A Small Self Administered Scheme (SSAS) is an occupational pension scheme that gives its members and Trustees lots of flexibility and control over what it invests in.  A bit of technical speak: It is a specific form of trust which complies with the Finance Act 2004 and is registered with HM Revenue Customs & Excise (HMRC) as a registered pension scheme.

A SSAS is set up on a “money purchase basis”. This means that the money members get out of the scheme when they retire depends on how much money is paid in for them, and how their investments perform.

The scheme can have up to 12 members and they are most likely to be directors, family or key employees of a company – which is known as the ‘sponsoring employer’. Members must be over the age of 18 and for our schemes, all members are also Trustees.

The sponsoring employer is the company who pays the contributions to the scheme for its employees. Contributions can be varied in line with its profits and there is no commitment to pay any level of contributions so no profit one year = no contributions have to be made.

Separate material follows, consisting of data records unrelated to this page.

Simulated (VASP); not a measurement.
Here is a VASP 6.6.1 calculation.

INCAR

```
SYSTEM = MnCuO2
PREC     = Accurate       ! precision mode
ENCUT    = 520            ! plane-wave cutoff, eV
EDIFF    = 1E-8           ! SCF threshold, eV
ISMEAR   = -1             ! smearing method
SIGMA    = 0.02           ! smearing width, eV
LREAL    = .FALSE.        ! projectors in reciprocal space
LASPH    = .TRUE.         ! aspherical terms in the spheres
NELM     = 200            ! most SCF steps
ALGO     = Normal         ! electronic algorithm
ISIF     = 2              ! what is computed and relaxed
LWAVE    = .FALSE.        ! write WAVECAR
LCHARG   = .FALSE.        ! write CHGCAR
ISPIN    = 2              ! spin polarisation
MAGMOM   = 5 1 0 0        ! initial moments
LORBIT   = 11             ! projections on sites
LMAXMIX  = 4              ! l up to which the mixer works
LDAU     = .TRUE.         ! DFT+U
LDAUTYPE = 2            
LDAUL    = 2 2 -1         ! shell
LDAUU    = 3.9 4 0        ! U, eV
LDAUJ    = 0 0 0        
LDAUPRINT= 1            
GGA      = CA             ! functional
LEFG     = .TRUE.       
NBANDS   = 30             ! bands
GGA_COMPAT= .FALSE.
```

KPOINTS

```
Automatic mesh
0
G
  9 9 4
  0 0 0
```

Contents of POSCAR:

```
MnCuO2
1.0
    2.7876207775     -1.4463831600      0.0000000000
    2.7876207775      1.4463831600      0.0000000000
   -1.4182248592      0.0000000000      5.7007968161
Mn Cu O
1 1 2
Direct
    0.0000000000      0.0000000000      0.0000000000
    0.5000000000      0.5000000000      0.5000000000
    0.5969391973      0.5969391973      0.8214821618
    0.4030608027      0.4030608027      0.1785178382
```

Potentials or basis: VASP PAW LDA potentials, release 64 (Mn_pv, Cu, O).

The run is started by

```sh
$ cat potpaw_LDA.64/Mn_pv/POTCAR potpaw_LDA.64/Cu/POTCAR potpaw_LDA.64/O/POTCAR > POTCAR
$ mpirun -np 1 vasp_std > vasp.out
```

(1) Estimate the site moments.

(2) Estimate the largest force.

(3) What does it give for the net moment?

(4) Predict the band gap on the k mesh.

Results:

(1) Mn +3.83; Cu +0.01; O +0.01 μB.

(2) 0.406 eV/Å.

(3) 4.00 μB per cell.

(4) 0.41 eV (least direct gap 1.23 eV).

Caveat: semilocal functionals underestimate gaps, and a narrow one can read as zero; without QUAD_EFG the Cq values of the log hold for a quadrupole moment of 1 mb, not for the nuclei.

Any contributions made to the scheme are tax relievable which means they are deducted from the company profits when calculating its corporation tax bill. Contributions can be made regularly, as one offs or a combination of both.

There is a maximum level of contributions that can be made for members and the level will vary depending on each member’s circumstances. We always check this out once we have details about each member.

An employer can have more than 1 SSAS and the company is active and trading.

The benefit of a SSAS is that it isn’t tied to a particular provider so it can be moved to another provider if you are not happy the service you receive. The same goes for our SSAS’s, if you are unhappy with our service, you can choose another provider to deal with your scheme.

We do not charge for you to move (to us or away from us), that’s how confident we are that you will be happy with our service. Any member can also transfer their share of the scheme to another pension scheme if they no longer want to be part of the scheme. The scheme can also be wound up once all members have been transferred out.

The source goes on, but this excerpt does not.